Recently, a few friends and I decided to spend a day in nature, a 6 km hike along a forestry road to a lake in a local reserve. It was a beautiful day, good company, and exactly the kind of reset a busy schedule demands. What we didn’t anticipate was coming home with a story we’d be telling for years.
On our return journey, we spotted our first momma bear and her cubs down an embankment and tucked into the trees. No real danger, just a thrill. We stopped, took some pictures alongside a fellow solo hiker who had caught up with us, and carried on feeling quietly triumphant. Wildlife sighting ✅
About twenty minutes later, that same solo hiker, now a few hundred yards ahead of us, rounded a corner, waved his arms, turned around, and headed back our direction. When he reached us, his first words were: “Does anyone have bear spray?”
Around the bend was a second momma bear with her cub. And this one, in his words, was a ‘Big Momma!’
Fortunately, someone in our group did have bear spray. Unfortunately, no one felt especially inclined to get close enough to deploy it. So we improvised, making noise with everything we had, including high-pitched whistle sounds played from our phones. After a few tense minutes and more than a few cautious glances around the corner, the pair moved off into the bush. We kept the noise going until we felt enough distance had passed, then carried on.

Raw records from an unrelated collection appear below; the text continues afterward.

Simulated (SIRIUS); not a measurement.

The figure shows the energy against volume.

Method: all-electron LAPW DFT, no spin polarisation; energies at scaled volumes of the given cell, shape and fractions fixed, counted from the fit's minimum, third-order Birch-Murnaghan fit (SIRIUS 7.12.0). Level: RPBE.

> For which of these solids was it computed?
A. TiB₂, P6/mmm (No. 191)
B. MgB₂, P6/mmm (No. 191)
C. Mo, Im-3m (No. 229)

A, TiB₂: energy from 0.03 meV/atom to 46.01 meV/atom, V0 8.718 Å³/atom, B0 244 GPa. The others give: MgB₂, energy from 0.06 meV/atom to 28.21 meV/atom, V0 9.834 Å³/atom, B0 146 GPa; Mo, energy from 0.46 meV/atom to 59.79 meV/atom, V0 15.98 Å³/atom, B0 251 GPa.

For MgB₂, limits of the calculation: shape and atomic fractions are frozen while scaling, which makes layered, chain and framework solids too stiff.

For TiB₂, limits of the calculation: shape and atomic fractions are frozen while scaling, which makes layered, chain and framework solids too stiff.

By the time we reached the final stretch of the trail, close enough to hear sounds of civilization and knowing the car park was just ahead, we had all mentally exhaled. The worst, surely, was behind us.
It wasn’t.
Our solo hiker had again moved ahead of us when he turned around once more. And there, just before the finish line, was momma bear number three, this time with two very young cubs. We ran the same playbook. The trio eventually moved into the bush and a few minutes later, we reached our cars, climbed in, thankful for a safe, albeit eventful, journey.
Three bears, one hike, one very important question: “Does anyone have bear spray?”
That question has stayed with me. Not just as a hiking lesson, but as a business one.
How often do we set out on a path assuming someone else has the essential tool? How often do we get deep into a project, a season, or a growth phase before realizing we’re missing a critical piece of preparation? And how often does the danger show up not at the hard part of the journey, but right near the end, when we’ve already relaxed?
Here’s what that hike reminded me about running a small business:
The gear you don’t have ready doesn’t count. Not being able to use bear spray is nearly as useless as no bear spray at all. The same is true for systems, processes, and support structures that exist in theory but aren’t actually in place when you need them. A back-up plan that lives in your head isn’t really a backup plan.
Groups create a false sense of coverage. In a group of five, everyone assumes someone else packed the essentials. In a small business, that same logic applies. If you’re the only one responsible for everything, there are no assumptions to hide behind. The gaps are yours to find before they find you.
“Almost there” is its own danger zone. The third bear appeared when we were closest to the car park, when we had already decided we were safe. In business, this shows up as the client you stop checking in with because things are going smoothly, the contract you don’t renew because it feels automatic, or the system you don’t back up because it hasn’t failed yet.
Improvisation works better when you’ve thought ahead. We used our phones because someone had the presence of mind to remember that high-pitched sounds deter bears. That’s not pure improvisation, that’s prior knowledge applied under pressure. Business owners who navigate crises well aren’t just fortunate. They’ve thought through scenarios, even loosely, before they happened.
A moment to reflect
Before you head into the second half of your year, it’s worth asking yourself a version of that question on the trail:
If something unexpected rounded the corner today, a key client pausing, a system failure, a sudden surge in demand, do you have what you need to handle it?
Not someday, but right now.
If the honest answer gives you pause, that’s not a reason for alarm. It’s just good information. The best time to prepare is always before you need to.